Of the 130 merit badges a Boy Scout can earn, including such survival skills as emergency preparedness and first aid, toppling ancient rocks is certainly not one of them. A couple of troop leaders recently pulled a very meritless stunt when they brought down a 170-million-year-old rock formation in Utah’s Goblin Valley State Park.
According to the New York Daily News, Boy Scouts of America troop leaders Glenn Taylor and David Hall face felony charges after the pair purposely knocked over one of the mushroom-shaped ancient rock formations in Goblin Valley, a state park distinguished by its thousands of unique sandstone hoodoos – tall, thin spires of rock formed by erosion.

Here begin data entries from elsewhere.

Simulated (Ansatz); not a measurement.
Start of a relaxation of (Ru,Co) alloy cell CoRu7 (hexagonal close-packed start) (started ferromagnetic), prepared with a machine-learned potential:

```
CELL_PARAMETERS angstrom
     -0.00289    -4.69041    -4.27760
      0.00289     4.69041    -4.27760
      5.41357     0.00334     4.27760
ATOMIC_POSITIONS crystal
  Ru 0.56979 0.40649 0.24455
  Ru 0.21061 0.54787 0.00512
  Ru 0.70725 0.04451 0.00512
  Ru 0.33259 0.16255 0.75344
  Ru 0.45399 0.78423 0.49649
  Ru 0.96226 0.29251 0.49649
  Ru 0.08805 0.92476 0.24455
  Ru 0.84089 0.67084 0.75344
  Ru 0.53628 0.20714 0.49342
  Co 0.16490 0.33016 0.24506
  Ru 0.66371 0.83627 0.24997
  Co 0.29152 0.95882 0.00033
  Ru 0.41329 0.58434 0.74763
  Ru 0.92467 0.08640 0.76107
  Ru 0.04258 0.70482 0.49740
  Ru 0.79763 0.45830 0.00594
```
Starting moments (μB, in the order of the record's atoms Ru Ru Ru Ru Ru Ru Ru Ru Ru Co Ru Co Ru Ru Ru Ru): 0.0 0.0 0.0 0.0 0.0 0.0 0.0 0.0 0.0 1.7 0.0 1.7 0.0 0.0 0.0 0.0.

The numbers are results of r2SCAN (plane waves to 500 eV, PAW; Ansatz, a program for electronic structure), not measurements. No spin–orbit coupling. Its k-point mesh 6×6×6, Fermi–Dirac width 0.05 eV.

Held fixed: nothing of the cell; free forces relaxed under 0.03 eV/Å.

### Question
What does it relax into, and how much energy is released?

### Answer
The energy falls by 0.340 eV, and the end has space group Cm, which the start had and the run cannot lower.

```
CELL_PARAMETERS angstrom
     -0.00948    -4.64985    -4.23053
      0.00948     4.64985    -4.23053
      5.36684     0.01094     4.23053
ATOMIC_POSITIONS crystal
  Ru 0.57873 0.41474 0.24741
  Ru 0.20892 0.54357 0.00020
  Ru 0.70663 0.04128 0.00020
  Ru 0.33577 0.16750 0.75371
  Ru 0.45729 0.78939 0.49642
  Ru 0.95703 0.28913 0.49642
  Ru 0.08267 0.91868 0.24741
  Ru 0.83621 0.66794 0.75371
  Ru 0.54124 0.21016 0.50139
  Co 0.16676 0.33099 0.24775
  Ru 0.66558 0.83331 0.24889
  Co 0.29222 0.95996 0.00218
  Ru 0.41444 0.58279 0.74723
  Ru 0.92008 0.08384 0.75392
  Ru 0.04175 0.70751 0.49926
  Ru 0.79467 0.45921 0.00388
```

“It’s a valley full of these rocks that are perched up on these earth platforms, and obviously we’re very concerned and upset that someone would come and destroy this natural wonder that took millions of years to be formed,” Jeff Rasmussen, deputy director of Utah State Parks and Recreation, told Fox 13 News.
Park officials became aware of the troop leaders’ harebrained stunt after they came across a video posted to the Facebook page of one of the men involved in toppling the Utah rock.
In the video, filmed by Hall, Taylor is seen shoving the boulder with both arms until the base of the boulder crumbles.
Hall instructs Taylor to “wiggle it” to apparently loosen the rock. After some “wiggling,” the ancient rock formation crashes to the desert floor, much to the adulation of the men who witnessed Taylor push the boulder over.
The two troop leaders, along with a third companion who is seen in the video, cheer, dance and applaud Taylor for pushing the 170-million-year-old formation to the ground.
"We have now modified Goblin Valley," Hall says in the video. "A new Goblin Valley exists, with, uh, this boulder down here at the bottom.”
“Some little kid was about ready to walk down here and die, and Glenn saved his life by getting the boulder out of the way,” Hall says. “It’s all about saving lives here in Goblin Valley.”
According to the Associated Press, the two men were leading a troop of 14- to 15-year-old boy scouts on a trip to Goblin Valley. When they came across the rock formation, they thought it looked loose and feared that it could be dangerous. The troop leaders reportedly decided to knock the ancient rock over before it could hurt someone.
“This is about saving lives,” Hall told the Associated Press. “One rock at a time.”
Hall later elaborated on their intentions to NBC News: "We came across this two- to three-thousand-pound boulder that was resting on about an inch-and-a-half-thick, razor-thin ledge of dirt.
"Upon putting a little pressure on it, you could see that it was moving and just then a couple of families walked up right below that rock and went around it…and stopped for a family photo.
"And the thought that went through our minds was if this would have fallen while they were coming up that valley, up that very well-used walkway, numerous fatalities would have happened."
Not surprisingly, the Boy Scout leaders’ actions drew a lot of head-shaking and condemnation from those who say their actions were inappropriate and uncalled for. Even the Boy Scouts of America spoke out against the troop leaders’ stunt.
“We are shocked and disappointed by this reprehensible behavior," Deron Smith, a spokesman for the Boy Scouts, said in a statement on Friday according to NBC News. "The isolated actions of these individuals are absolutely counter to our beliefs and what we teach."
Smith continued: "We are reviewing this matter and will take appropriate action.”
“This has been formed for literally millions of years, and it’s supposed to last for a long time. It doesn’t need individuals doing the work of Mother Nature,” Eugene Swalbert, a spokesman for the park system, told the Desert News.
According to CBS News, the men involved in toppling the ancient rock recognized their actions were uncalled for and that they should have contacted park rangers.
Hall added, however, that "one more rock falling to the ground is not going to destroy the beauty of the park. Eventually, the erosion brings all of them down."
If convicted of felony charges, the two men won’t be able to serve as troop leaders for the Boy Scouts any longer.